Amphetamine pills made in Lebanon and Syria are increasingly turning up in Africa, Europe and Asia, pointing to a worrying expansion for Levantine crime networks, a UN narcotics watchdog said in a report on Thursday.
The International Narcotics Control Board (INCB) study highlights recent seizures in Austria, Italy, Malaysia, Sudan and Egypt as “potentially indicating new markets and trafficking routes” for so-called “Captagon” pills, a cocktail of fenethylline and other drugs.
“Police in Austria dismantled an international drug ring suspected of smuggling around 30 tonnes of Captagon tablets originating in Lebanon via Austria to Saudi Arabia in recent years,” said the INCB’s 160-page annual report.

“In March 2021, customs authorities in Malaysia seized 94.8 million Captagon tablets containing amphetamine, worth $1.26 billion, in the country’s largest ever drug operation.”
Africa may be another new frontier for Levantine Captagon exports. Egypt and Sudan both reported seizing more than 14 million tablets in 2020, while reported seizures as far afield as Namibia and Mozambique are on the rise, the report says.
Captagon — also known as the “poor man’s cocaine” — takes its name from a once-legal treatment for hyperactivity disorder. The pills have proliferated, owing in part to an industrial boom in government-held and recaptured areas of war-torn Syria.
Gulf countries have criticised Beirut for not co-operating in the war against Captagon and other drugs, even as Lebanon — which is in the midst of its worst ever economic crisis — looks to repair ties with the oil-rich region.
Lebanese political party and militant group Hezbollah has denied involvement in the trade, though members of the group have been hit by US sanctions for running criminal enterprises to finance their operations.
Captagon pills are popular among night workers, dieters, students cramming for exams and others, and are a drug of choice for armed militants in Syria and elsewhere, who say they sharpen wits on the battlefield.

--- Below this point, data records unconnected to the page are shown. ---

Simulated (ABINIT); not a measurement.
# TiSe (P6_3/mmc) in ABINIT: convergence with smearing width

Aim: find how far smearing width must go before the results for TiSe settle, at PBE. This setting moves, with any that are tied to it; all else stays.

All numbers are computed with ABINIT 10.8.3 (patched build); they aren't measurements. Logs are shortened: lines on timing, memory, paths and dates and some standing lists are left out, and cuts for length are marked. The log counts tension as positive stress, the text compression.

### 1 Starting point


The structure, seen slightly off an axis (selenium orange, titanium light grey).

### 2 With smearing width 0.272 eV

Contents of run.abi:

INCB researchers also say drug gangs’ illicit financial flows is hurting developing nations, while social media posts “glamourising negative behaviour” attract newcomers to hazardous controlled substances.
“Social media not only promote negative behaviours … but also offers users the opportunity to buy cannabis, prescription painkillers and other controlled substances,” said INCB president Jagjit Pavadia.